$A^TA=B^TB$. Is $A=QB$ for some orthogonal $Q$?

Suppose that $A$ and $B$ are two real square matrices and $A^TA=B^TB$. Can we say that $A=QB$ for some orthogonal matrix $Q$?

If they are vectors we have $\|a\|^2=a^Ta=b^Tb=\|b\|^2$, so intuitively clear, since we just have to rotate. But it is hard to picture the matrix case but I have not been able to show.

The answer is yes. In particular, it suffices to show that for every matrix $A$, there exists an orthogonal matrix $U$ such that $$ A = U \sqrt{A^TA} $$ which is to say that each matrix has a polar decomposition.

There is also a nice geometric way to see this.

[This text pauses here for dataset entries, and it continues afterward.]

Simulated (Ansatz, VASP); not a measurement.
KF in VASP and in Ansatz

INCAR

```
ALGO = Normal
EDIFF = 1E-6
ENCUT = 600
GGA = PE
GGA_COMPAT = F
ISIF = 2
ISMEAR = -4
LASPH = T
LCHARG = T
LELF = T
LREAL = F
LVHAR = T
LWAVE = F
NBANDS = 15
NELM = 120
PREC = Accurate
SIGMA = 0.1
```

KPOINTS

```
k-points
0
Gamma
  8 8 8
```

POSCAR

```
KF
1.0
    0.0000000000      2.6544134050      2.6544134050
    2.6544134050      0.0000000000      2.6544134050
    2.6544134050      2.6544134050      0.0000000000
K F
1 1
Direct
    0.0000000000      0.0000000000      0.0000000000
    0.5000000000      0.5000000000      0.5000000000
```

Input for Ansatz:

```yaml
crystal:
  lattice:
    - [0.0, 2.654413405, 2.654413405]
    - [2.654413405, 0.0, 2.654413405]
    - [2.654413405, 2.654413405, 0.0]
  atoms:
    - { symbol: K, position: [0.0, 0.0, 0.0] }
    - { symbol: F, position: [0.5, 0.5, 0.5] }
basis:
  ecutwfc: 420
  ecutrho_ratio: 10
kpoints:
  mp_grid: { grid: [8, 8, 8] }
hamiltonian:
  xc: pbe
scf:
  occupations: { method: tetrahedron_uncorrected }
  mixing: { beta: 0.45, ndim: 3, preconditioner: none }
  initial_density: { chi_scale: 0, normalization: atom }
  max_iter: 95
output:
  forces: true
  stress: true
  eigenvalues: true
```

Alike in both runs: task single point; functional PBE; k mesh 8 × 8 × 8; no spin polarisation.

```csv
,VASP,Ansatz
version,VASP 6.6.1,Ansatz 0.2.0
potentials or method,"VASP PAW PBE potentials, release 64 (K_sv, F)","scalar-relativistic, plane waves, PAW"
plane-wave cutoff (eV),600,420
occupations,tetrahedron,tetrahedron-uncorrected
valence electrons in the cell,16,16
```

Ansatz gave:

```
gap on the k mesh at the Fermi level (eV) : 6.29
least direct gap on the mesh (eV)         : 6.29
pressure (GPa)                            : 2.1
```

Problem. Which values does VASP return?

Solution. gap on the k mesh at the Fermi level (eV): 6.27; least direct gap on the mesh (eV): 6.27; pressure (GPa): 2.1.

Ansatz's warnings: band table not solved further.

The geometric interpretation of the singular value decomposition says that a $(n\times n)$-matrix $A$ maps the unit $(n-1)$-sphere in $\mathbb{R}^n$ to a hyperellipsoid. The lengths of the axes of this ellipsoid are the roots of the eigenvalues of $A^T A$.

So if $A^T A = B^T B$, the matrices $A$ and $B$ map the unit $(n-1)$-sphere to congruent hyperellipsoids. Hence $A$ and $B$ must be the same up to an orthogonal matrix, which represents the isometry that maps one hyperellipsoid into the other.